Birthright citizenship: why the text, history, and structure of a landmark 1952 statute doom Trump’s executive order 14160

The United States Capitol building is seen in Washington D.C., United States, on December 9, 2025
(Celal Gunes/Anadolu via Getty Images)

Brothers in Law is a recurring series by brothers Akhil and Vikram Amar, with special emphasis on measuring what the Supreme Court says against what the Constitution itself says. For more content from Akhil and Vikram, please see Akhil’s free weekly podcast, “Amarica’s Constitution,” Vikram’s regular columns on Justia, and Akhil’s new book, Born Equal: Remaking America’s Constitution, 1840-1920.

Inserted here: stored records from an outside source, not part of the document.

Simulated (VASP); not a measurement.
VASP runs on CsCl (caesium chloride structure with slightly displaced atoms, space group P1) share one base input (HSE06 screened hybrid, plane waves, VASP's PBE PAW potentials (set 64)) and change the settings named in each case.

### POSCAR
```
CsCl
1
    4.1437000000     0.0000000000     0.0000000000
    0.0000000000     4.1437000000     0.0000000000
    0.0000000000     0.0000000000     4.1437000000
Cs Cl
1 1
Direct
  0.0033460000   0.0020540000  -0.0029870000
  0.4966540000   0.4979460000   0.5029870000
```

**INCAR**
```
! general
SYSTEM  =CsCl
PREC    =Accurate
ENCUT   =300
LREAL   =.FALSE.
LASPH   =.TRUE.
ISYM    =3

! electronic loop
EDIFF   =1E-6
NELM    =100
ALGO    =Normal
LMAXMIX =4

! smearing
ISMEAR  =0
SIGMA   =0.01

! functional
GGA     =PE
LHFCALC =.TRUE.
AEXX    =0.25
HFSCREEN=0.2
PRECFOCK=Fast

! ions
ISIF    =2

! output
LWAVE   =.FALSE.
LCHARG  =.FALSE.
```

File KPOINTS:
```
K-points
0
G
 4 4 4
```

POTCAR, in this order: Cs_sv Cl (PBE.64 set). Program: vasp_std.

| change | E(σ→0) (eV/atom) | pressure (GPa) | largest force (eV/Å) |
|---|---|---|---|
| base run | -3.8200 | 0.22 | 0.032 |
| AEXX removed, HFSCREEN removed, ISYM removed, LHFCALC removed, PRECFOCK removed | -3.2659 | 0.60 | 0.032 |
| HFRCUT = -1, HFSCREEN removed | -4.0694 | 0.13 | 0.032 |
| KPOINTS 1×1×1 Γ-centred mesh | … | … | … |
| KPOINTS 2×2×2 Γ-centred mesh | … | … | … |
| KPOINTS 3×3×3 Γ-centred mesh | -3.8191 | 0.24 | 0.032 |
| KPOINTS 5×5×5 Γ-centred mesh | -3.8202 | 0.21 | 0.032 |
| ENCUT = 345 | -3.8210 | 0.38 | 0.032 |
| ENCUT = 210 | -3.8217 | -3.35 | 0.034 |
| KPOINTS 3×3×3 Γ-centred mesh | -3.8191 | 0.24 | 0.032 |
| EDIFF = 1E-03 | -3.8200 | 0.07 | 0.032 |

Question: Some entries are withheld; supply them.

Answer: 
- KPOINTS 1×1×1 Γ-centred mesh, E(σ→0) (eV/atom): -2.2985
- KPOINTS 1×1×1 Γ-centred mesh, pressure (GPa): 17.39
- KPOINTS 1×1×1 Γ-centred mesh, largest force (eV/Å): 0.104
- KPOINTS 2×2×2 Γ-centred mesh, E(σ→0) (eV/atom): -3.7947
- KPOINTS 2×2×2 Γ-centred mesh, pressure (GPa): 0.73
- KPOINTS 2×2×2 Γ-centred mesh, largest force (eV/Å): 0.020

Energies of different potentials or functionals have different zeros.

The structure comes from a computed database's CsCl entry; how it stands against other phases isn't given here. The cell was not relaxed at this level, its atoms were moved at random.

Put aside, for a moment, all the ways that President Donald Trump’s attempted redefinition of birthright citizenship in his executive order 14160 violates the plain letter and obvious spirit of the 14th Amendment. Bracket, for now, the Trump order’s incompatibility with the Supreme Court’s landmark 1898 decision in United States v. Wong Kim Ark, and indeed with every ruling of every notable American court ever to rule on birthright citizenship. Forget, for argument’s sake, Trump’s mercurial repudiation of what every post-Civil War president – including Trump himself, in his first term – has ever done when encountering babies born on American soil under the American flag to foreign parents who themselves are neither U.S. citizens nor green-card holders.

Focus instead, for just a few minutes, on 8 U.S.C. § 1401(a), part of the 1952 Immigration and Nationality Act, which has remained on the books for nearly three quarters of a century. It states: “The following shall be nationals and citizens of the United States at birth: (a) a person born in the United States, and subject to the jurisdiction thereof.”

This language, of course, closely tracks the language of the citizenship clause of the 14th Amendment itself, to wit: “All persons born … in the United States, and subject to the jurisdiction thereof, are citizens of the United States.”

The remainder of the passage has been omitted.